BoE mortgage cap: The industry responds

From October 1 lenders will need to ensure that no more than 15% of their total number of new residential mortgages are above a LTI ratio of 4.5.

Some are taken aback by the news, including Mark Harris, chief executive of mortgage broker SPF Private Clients.

He said: “It is surprising that the Bank of England feels this move is necessary.

“The heat has clearly come out of the housing market and virtually all mortgages are now done on a repayment basis.

“Borrowers are opting for fixed rates and when interest rates start to rise, wage inflation will improve.

“With all this going on, it is not clear why the Bank feels the need to get involved; lenders are broadly sticking to these suggested restrictions anyway.”

And Ray Boulger, senior technical manager of John Charcol, said: “There’s very few lenders who are doing more than 15%.

“If lenders were forced to apply the restriction on a regional basis rather than national it would have more of an impact.”


The general consensus is that capping high loan to income lending primarily impacts London lending.

Simon Crone, vice president of mortgage insurance Europe for Genworth, said: “Limiting the proportion of high loan to income mortgages is a well-intended move, but it will mostly affect London and adds to a series of interventions that encourage growth with one hand and rein it in with the other.

“To guard against the need for another re-think, we need to work towards a fully planned and sustainable framework that maintains a lasting balance in the mortgage market.”

Adrian Anderson, director Anderson Harris, agreed. “These new rules will have a much bigger impact on borrowers in London and the South East than elsewhere.

“More people in London are on basic salaries with a bonus element and this needs to be taken into account.

“Such a limitation suits a model where someone earns a basic salary and no bonus but doesn't suit a more typical model for the professional working in London and the south east where bonuses form a large proportion of their remuneration.”

And Ray Boulger added: “If the bank does want to impact London prices - although bear in mind the market is already adjusting - it’s much better to introduce measures that are targeted in London without specifying so it picks up other expensive parts of the country.”


Paul Hunt, Phoebus Software managing director, supports the Bank’s move. “These are sensible recommendations announced by the Governor or the Bank of England’s in his statement this morning, and it is a little surprising that lenders have been lending at higher LTI ratios given the recent financial instability,” he said.

“Whilst we want to get people onto the property ladder it has to be in a way that is affordable in the long-term taking into account income potential and interest rates rise.

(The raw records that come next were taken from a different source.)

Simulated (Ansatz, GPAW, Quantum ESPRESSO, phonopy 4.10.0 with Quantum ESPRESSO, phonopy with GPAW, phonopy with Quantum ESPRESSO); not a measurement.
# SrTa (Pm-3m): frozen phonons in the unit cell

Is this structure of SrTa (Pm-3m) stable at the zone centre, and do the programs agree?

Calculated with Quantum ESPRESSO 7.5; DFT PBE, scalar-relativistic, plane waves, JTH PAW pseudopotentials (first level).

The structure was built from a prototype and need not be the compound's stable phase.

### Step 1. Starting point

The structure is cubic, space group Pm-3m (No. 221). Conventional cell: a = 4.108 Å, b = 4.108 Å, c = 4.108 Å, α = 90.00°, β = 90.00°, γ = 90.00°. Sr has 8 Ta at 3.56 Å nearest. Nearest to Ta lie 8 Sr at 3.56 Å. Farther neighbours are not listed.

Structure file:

"The cap on higher loan to income ratios along with the stress test for lenders will also complement the affordability measures already implemented by MMR.”

And Lloyd Cochrane, head of mortgages at NatWest and RBS, which introduced a four times loan-to-income cap, said: “We recognise the need to manage any signs of pressure in the housing market and welcome the changes the FPC has made today.”

But Jonathan Samuels, chief executive of Dragonfly Property Finance, felt the Bank has not gone far enough with such measures. "Mark Carney repeatedly used the word proportionate to describe the measures announced in the Financial Stability Report but some might call them paltry,” he said.

"The jury is out on whether these measures will cool the property market down in any material way, notably in London and the South East. They’re a start but they may, with the benefit of hindsight, prove to be insufficient.

"There are caps, limitations and new affordability rules but they're arguably limited in their effect.

"The Bank seems confident that household indebtedness at present doesn't pose a threat to financial stability. This, to an extent, is the great unknown as we will only know the true threat once rates actually begin to rise.

"Testing people's ability to cope with loan repayments at a rate 3% higher than at the origination of the loan is a sensible idea, as the interest rate up-cycle will pose a challenge to homeowners around the UK.

"Overall, it's a mixed bag but then we've come to expect that from the Bank of England of late."


Graham Lock, director and co-founder of House Network, was concerned that the Bank is creating an unstable market with its meddling.

“Natural market forces will dictate and as a nationwide online estate agent, we're already hearing slight rumblings of demand slowing and prices stabilising,” he said.

“The Bank of England trying to manipulate the market could cause panic and volatility to develop as people worry about the value and saleability of their homes."

Paul Broadhead, head of mortgage policy at the BSA, was concerned at the impact the LTI caps could have on first-time buyers. “This type of blunt instrument is untested in the UK market and there is a risk of unintended consequences, particularly for first-time buyers,” he said.

“This group naturally need to borrow at higher income multiples, and can do so provided they meet affordability criteria. It is important that they aren't pushed towards more expensive credit, despite being able to afford a mortgage.

Mark Harris also feels the move is too inflexible, as he added that conditions should be added for high-net-worth borrowers.

He said: “Many outgoings are fixed outgoings: if you are earning £40,000 you might not be able to afford 4.5 times income but if you are earning £400,000, it might be perfectly affordable to take on a mortgage that is six times your income.”


Simon Crone wants the UK to emulate the Canadian Market, where a far higher proportion of mortgages are insured, either privately or by the government’s Canada Mortgage and Housing Corporation.

He said: “Mortgage insurance provides a more targeted and sustainable means of implementing sensible LTI limits and promoting good underwriting practice.

“Such a move would also provide much needed clarity on the future of high loan to value lending post-Help to Buy, which is more important than ever following today’s announcement.

“Moves to tighten affordability tests so soon after the Mortgage Market Review threaten to cast a further shadow over the first-time buyer market, which already recorded the slowest growth in April when the new rules came into play.

“The recovery of high LTV lending has relied on the government initiative, and the use of private mortgage insurance to fulfil this role beyond 2016 could support greater first time buyer activity while encouraging the necessary discipline to manage risk.”